5x7, soft pastel
Joe's Hopper is a terrestrial type dry fly. This particular fly can also be fished as a wet fly when it's weighted. While it does look like something out of a bad sci-fi movie, it's supposed to represent a common grasshopper.
Terrestrial fishing flies are land-based creatures (think spiders, beetles, ants and crickets). My husband even has a few mouse-like flies in his fly box...but I draw the line at painting a mouse fly. It's bad enough I had a nightmare last night of being buried alive with stone fly nymphs crawling all over me!
Developed by Art Winnie in the early 1940's. Joe's Hopper was known as the Michigan Hopper but evolved into the name of Joe's Hopper by the 1950's. Why Joe? Because it was a popular pattern used by Joe Brooks (1901-1972). Joe was often referred to the Father of Modern Fly Fishing and is actually in the IGFA Fishing Hall of Fame...now, who knew there was a fishing Hall of Fame? Not me but I suppose my dad would have known.
This fly is fished within riffles (rocky or shallow parts of a stream or river with rough water) or along banks and deep pools during the hottest part of the day. Think of those hot summer days when the grasshoppers are out bugging the heck out of you. That's when you use this little guy.

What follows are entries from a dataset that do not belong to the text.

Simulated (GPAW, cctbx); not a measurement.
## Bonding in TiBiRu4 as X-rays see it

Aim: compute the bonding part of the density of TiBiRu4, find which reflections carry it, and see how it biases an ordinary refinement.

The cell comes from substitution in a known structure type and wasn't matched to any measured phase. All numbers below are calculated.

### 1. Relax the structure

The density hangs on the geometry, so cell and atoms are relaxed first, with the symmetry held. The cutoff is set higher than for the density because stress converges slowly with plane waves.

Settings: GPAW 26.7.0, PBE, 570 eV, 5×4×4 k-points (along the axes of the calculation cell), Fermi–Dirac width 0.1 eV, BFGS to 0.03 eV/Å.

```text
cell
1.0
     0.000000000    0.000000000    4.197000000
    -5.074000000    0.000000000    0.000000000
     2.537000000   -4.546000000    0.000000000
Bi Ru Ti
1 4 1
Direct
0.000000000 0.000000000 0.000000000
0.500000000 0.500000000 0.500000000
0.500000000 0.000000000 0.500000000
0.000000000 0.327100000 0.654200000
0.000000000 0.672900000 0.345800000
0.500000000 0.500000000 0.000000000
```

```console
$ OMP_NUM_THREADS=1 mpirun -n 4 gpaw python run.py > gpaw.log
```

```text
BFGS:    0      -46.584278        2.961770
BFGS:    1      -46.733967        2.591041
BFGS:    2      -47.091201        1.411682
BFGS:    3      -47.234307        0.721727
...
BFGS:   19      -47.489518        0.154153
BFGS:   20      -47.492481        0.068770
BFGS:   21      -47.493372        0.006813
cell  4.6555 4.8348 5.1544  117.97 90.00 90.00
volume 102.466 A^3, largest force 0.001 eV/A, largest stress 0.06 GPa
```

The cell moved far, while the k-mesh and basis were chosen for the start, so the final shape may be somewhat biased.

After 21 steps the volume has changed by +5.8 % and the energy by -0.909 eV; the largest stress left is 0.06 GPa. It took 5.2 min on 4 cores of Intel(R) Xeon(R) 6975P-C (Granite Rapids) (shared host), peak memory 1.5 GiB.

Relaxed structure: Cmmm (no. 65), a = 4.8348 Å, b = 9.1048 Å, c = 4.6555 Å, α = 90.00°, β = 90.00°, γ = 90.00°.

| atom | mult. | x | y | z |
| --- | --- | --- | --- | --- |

I should point out that during hatching, the Hopper doesn't work well (because there's plenty of good eats for the fish I presume) but when there's a shortage of nymphs...pull this guy out and give him a try!
OK...I know...I'm beginning to sound like a fly fisherman. Don't tell my husband or I'll be drafted soon to get out on the water with him! I think I'm content to just paint these puppies in the comfort of my studio instead.
Hope you enjoy this one and only terrestrial!